Authentic Mexican chocolate caliente is comforting, as hot chocolate should be, but it is also unexpectedly refreshing. The main ingredient is less intense than the darker chocolate often used in other versions of this beverage, and the cinnamon is nothing short of stimulating.

In Mexico, hot chocolate is most often prepared with tablets of rustic chocolate de mesa, “table chocolate,” which can be easily found in the U.S. at Mexican grocery stores and even large supermarkets. The two most common brands are Ibarra (made by a company in Jalisco, Mexico) and Abuelita (a Nestle product). These tablets contain cacao paste, of course, but also sugar and cinnamon.

People in Mexico often partake of this comforting drink for breakfast or a late supper any day of the week, as well as at Christmastime (such as the Posadas celebrations) and for special occasions such as Day of the Dead. It is often served with delicious sweet bread or basic white bread (such as bolillos), which is dunked into the hot liquid.

Ingredients

  • 2 (3-ounce) tablets Mexican table chocolate
  • 4 cups milk

Steps to Make It

  1. Gather the ingredients.

  2. The tablets of chocolate de mesa are usually divided into 6 to 8 wedges. Place each tablet on a cutting board and cut with a sharp knife to divide the piece into the wedges. Don't worry if they don’t cut perfectly—you are going to be dissolving the chocolate.

  3. Place the milk in a saucepan over medium heat.
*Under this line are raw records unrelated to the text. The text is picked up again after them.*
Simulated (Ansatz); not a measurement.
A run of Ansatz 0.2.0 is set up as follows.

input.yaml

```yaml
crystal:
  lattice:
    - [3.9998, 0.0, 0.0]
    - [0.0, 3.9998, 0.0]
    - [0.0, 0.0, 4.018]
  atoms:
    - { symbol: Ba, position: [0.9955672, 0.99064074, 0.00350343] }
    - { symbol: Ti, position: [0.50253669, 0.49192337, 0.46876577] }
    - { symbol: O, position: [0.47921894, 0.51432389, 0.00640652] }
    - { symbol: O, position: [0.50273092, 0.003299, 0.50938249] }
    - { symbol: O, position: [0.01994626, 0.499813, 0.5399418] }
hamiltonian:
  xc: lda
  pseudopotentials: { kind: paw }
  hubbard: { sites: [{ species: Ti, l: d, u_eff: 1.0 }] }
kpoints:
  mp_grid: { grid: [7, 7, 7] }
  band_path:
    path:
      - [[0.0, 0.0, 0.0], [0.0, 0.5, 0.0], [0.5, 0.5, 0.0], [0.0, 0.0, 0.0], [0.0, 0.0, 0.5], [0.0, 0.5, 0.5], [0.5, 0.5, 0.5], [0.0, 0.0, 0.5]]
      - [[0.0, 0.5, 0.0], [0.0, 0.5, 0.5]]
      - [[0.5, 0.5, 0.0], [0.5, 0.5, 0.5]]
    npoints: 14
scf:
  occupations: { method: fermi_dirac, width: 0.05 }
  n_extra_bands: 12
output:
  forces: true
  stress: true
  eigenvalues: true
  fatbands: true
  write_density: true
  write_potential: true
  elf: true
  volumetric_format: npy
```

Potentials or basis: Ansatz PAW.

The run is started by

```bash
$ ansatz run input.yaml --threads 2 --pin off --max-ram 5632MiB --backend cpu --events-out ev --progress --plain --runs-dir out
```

  4. Once the first tiny bubbles begin to appear in the milk, add the wedges of chocolate and continue heating, stirring slowly but constantly, until the chocolate has melted. Do not let the milk boil; if it looks as if it is going to start boiling, take the pan off the heat for a few minutes, continue to stir, then turn the burner down somewhat and return the pan to the heat.

  5. Drink your hot chocolate as is, or place in a blender, half of the amount at a time, and carefully blend the mixture until the desired degree of frothiness has been reached.

  6. Pour your hot chocolate into rustic clay mugs for serving.

  7. Enjoy!

Tips

  • Please note that regardless of how well your milk and chocolate are blended, some solids will settle inside the cup as the beverage is enjoyed; this has to do with the nature of the ingredients, and it is normal. For this reason, it’s a good idea to provide either a stick of cinnamon or a teaspoon with each portion so that each drinker can stir the beverage as they enjoy.
  • In Mexico, a good mug of hot chocolate has some delicious espuma, or froth, on the top. Traditionally, this is created with molinillo. These are often very beautifully made and are as decorative as they are useful. The molinillo is inserted into the hot chocolate, either while the liquid is still in the pan or after it has already been poured into a cup. The cook then takes the handle of the utensil between her palms and makes the molinillo spin quickly back and forth in the liquid until the desired amount of froth is produced. It can take several minutes to create a lot of froth; patience and persistence are key.
  • If you don’t have an official molinillo, try the same technique with a wire whisk, or use a portable electric mixer or an immersion blender. If you prefer an authentic method even older than the molinillo, try pouring the drink back and forth between two bowls or pitchers until the espuma forms.
  • Though Abuelita and Ibarra are the ubiquitous commercial brands of chocolate de mesa, they are far from the only ones in existence. If you have access to other brands and/or artisanal chocolate products, by all means, take advantage of them. Try different kinds of chocolate for different occasions, or settle on just one favorite. Feeling adventurous? You might even want to make your own blend of chocolate, sugar, and cinnamon.

Recipe Variations

  • Sure, you can always add marshmallows, but why not do something new? Consider changing up your cup of comfort by making your hot chocolate with water, instead of milk. That’s how the pre-Hispanic Mexicans did it, as they did not have cows and so had no access to dairy products. Chocolate caliente made with water will definitely have a more pronounced cacao flavor. (Or try half milk half water.)
  • If you prefer an even sweeter beverage, experiment with different sweetening agents. White sugar is fine, but a bit of brown sugar, piloncillo, or even honey will add more layers of interest. It turns out that vanilla is just as Mexican as cacao is, so you will still be authentic if you add a small amount of good quality Mexican vanilla extract to your batch of chocolate. Start with just two drops, then taste until the desired degree of vanilla flavor has been achieved.
  • You can also spice it up with a pinch of cloves, nutmeg, or allspice in your hot chocolate—either in addition to the cinnamon or in place of it. Or, make your chocolate a little “hotter” by including some powdered chile pepper in the mix—not chili powder, which has cumin and other flavors in it—but a good quality ground ancho, chipotle, or other dried pepper. Use just a little, as you are not trying to make a mouth-searing concoction but rather add a fascinating additional element to an already complex flavor profile. Revel in the knowledge that the ancient Mexicans laced their chocolate with chile, too.